Tuesday, June 13, 2006

I can feel me falling....

There's that rut I've fallen into.

You know that one that keeps you from doing everything you've ever dreamed of because you can't say no? And I'm not sure I can get out of this particular wheel rut.

I have, yet again, taken on more than any superwoman can handle. I just wonder if this time I can stay sane while I try to work in all the things I need to do for my day job, I'm studying for a Microsoft Certification exam and it's SO HARD - I don't remember university being like this!, I've got to deal with my clients, finish up the contract I've been work in on in the big "Smoke", that means very long days, very short nights, and no time for the necessities, you know, laundry, meals, dishes, vacuuming, dusting, cutting the lawn, tidying up after everyone in my house, cleaning the kitty litter...

It really sucks when you have to wash your underwear in the sink and hang it on the shower stall because you don't have time to put on the washer and the dryer is full of those clothes you forgot to DRY when you changed the laundry last night.

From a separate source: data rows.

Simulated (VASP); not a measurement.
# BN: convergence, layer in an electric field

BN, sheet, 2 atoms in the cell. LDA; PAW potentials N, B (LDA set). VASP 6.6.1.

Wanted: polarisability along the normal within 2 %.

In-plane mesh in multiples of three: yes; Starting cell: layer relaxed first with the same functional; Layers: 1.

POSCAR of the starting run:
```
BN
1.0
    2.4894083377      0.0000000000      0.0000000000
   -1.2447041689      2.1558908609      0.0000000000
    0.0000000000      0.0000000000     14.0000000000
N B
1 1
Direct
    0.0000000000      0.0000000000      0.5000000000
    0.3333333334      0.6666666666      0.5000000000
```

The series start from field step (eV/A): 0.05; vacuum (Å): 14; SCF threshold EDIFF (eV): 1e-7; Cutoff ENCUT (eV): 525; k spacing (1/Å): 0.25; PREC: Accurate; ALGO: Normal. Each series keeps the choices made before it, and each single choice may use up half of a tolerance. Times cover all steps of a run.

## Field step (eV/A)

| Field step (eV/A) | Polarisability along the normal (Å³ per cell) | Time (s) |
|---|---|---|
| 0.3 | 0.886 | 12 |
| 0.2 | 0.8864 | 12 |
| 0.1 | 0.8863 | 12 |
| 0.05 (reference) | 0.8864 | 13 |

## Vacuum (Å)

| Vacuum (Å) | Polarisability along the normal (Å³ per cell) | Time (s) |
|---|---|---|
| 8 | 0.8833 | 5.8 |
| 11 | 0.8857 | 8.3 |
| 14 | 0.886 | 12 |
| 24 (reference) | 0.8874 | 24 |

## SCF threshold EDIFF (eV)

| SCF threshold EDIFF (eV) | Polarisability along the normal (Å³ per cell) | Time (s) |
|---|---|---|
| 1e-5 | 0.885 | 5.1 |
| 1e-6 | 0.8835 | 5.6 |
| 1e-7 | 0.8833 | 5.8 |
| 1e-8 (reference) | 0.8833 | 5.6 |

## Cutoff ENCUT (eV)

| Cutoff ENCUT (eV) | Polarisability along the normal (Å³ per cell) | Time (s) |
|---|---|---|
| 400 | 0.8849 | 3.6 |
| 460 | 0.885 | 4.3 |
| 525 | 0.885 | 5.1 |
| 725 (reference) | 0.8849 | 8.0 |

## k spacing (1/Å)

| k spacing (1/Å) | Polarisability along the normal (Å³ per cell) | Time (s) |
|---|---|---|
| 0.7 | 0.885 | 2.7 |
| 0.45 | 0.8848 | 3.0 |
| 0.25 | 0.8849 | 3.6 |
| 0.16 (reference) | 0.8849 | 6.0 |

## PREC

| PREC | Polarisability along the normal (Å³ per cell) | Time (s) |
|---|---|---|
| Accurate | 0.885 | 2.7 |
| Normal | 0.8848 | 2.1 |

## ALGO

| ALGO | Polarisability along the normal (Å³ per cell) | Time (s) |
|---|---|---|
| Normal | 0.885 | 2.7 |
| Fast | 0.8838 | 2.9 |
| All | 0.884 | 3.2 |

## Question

And on top of all that, all I want to do is get started on writing more than two quick sentences to remind myself of an idea I had for a story to write. At this point, I'd be happy to write a paragraph, which could explain why I'm here doing this while my hubby sleeps so peacfully beside me!

Hey, just writing it down has made it all seem OK. It's not so bad as I imagined it to be. There is light at the end of the tunnel becuase my contract will be finished at the end of this week, school will be out and my girl will be able to do some of the light house keeping duties, hubby gets some holidays so he'll be able to help out (maybe, if he gets his ass off the chesterfield long enough!) and my work website needs updating so he better freaking get at least that done!

Ah, I feel so much better, breaking my things to do into little pieces makes it so much more manageable!